3) the free use of the word "historical" in describing (rather immodestly, I thought) the achievement of the site and the publciation of the book was really distracting, and being a web-guy myself, I can tell you that numbers, content, email lists, all that stuff, are very easy to do on the web -- I had more spam in my inbox this morning than they had poems on their site -- and they didn't organize the site so well, it was ugly and amateurish, nothing to brag so much about (and they DID brag). It looked like the work of monks.
4) after all that, I don't think any of us can point to a single poem that managed to capture the public imagination or serve as a succinct (contradictory, emoitionally nuanced, "poetic," etc) reflection or summary of anti-war (or anti-whatever) feeling. I.e. the words didn't do the work.
So I think it did "us" more harm than good -- that, in an effort for poets to "get along" in a time of crisis (why, so that we can scare them with a united front? 40 of our strongest poets couldn't win a wrestling match with a smalltown junior high school team) we simply pretend we don't have ideas beyond public expressions of pacifism, angst, moral rage, etc -- wrong to me.
"We" poets were represented as rather inarticulate in the face of an administration that likes to walk around with their knives hanging out of their pockets, preferring rather to brandish their grandfatherly and evangelical tones on Fox and CNN. We have to find a way to defeat these tones with our own, which takes precision, practice, charisma, etc. -- not mere numbers and pious exhibitionism.
Poets are not a class, or above it all, or much better at thinking about these things, than anyone else. We fall into the same patterns that Bush falls into when he describes Americans as being naturally this or that, more just, incapable of torture, yadda yadda. We have to resist being "specialists" in anything in this regard, we have to not know our own friends -- to be in the world and outside of this "community." And stop grandstanding among ourselves. If you want to grandstand, go to Union Square.

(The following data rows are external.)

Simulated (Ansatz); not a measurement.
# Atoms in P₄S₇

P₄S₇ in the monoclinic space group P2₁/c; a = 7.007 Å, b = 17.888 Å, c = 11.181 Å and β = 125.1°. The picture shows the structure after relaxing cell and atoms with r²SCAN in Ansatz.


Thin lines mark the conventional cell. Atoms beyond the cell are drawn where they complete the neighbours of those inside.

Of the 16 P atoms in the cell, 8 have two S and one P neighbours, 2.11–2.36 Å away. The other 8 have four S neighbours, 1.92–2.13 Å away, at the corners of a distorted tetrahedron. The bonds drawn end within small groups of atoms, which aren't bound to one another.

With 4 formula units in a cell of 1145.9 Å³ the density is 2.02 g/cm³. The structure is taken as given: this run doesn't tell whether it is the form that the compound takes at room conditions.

There is a point to PAW, however, which is to improve upon it. It was still a good idea on some levels.
Oh dear, I'm in a bad mood... sorry dudes. Just stating my opinion.
Brian
[PS: Heriberto Yepez has some similar remarks on his website mexperimental.
Also, it shouldn't be assumed, because of I wrote above, that I am necessarily in favor of the various poetry anthologies coming from the "experimental" side of poetry are more successful -- I don't think so at all.
Finally, I support all efforts by poets to keep these issues alive, though I think it's quite ironic that a digital camera has done more work for "us" in this regard than any of the writing by journalists or defectors from the administration in the past months.]